My own response to the lecture described the hacker mentality as a "might-makes-right philosophy that equates freedom with one's technological power exercise it". Inspired by a related observation in David Brin's The Transparent Society, I postulated that competitions of technological power would, in fact, be won by well-resourced organisations rather than a few lone hackers.
Sure, classical hackers have won the occasional battle like reverse-engineering the Content Scrambling System for DVDs or jailbreaking iPods. But I'm pretty sure that Google, Apple, Microsoft and the rest ultimately have a far mightier influence over our electronic devices than Jon Lech Johansen, Richard Stallman or even Linus Torvalds. Meanwhile, the public's image of a "hacker" is largely informed by the kind of lawless computer whizzes they encounter most often: spammers, phishers, data thieves and authors of malware.

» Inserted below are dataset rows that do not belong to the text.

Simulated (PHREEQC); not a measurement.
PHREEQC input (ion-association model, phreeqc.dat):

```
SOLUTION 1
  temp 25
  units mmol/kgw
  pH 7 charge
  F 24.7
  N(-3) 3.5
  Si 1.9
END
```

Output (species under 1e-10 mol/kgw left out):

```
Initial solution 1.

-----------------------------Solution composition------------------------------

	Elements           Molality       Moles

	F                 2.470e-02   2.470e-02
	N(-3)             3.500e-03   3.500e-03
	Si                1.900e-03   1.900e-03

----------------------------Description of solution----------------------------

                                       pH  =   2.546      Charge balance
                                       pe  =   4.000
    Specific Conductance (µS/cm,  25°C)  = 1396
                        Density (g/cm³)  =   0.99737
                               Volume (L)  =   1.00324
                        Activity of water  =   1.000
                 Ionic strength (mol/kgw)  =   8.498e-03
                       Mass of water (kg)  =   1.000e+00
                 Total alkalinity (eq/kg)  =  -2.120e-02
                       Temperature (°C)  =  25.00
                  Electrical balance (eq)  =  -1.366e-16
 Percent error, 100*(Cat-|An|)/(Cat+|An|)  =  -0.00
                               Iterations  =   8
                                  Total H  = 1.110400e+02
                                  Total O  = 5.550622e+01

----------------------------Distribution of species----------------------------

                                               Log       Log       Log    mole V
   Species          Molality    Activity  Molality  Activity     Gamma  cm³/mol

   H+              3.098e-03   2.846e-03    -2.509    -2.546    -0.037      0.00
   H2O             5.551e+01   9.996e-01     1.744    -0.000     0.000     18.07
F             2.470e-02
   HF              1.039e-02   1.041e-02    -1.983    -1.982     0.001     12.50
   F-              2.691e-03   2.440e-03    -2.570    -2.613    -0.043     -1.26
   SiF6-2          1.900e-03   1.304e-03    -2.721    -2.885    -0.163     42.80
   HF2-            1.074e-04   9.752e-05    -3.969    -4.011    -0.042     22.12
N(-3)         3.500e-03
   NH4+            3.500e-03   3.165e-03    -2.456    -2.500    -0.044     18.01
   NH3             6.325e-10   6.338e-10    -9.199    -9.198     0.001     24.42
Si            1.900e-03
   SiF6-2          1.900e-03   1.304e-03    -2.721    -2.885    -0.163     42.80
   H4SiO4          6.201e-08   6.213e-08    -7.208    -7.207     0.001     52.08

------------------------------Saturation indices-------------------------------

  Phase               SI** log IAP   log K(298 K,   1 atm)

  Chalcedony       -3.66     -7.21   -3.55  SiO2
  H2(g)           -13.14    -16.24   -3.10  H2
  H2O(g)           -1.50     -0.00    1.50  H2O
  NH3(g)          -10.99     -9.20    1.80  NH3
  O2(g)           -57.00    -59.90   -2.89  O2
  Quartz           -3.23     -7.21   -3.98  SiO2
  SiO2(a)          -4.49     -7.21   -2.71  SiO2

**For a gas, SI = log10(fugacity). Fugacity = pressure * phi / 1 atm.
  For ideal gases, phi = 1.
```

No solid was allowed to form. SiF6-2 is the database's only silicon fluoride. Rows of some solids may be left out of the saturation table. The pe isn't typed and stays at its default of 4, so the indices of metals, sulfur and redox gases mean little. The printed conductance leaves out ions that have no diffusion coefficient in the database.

The law recognises this, and curtails rights like freedom of action and freedom of speech where, in the view of the law-makers, one person's exercise of those freedoms would interfere with someone else's freedom or well-being. So my freedom and ability to write e-mail software, for example, does not entail the right to e-mail fraudulent advertisements for Viagra to every e-mail address I can download.
Perhaps an honest-to-God cyberlibertarian would say that I should have the right to send whatever e-mail I like to whomever I like. But would he or she appreciate the same activity from Google, say, who possesses vastly greater reserves of information and software development skill than I?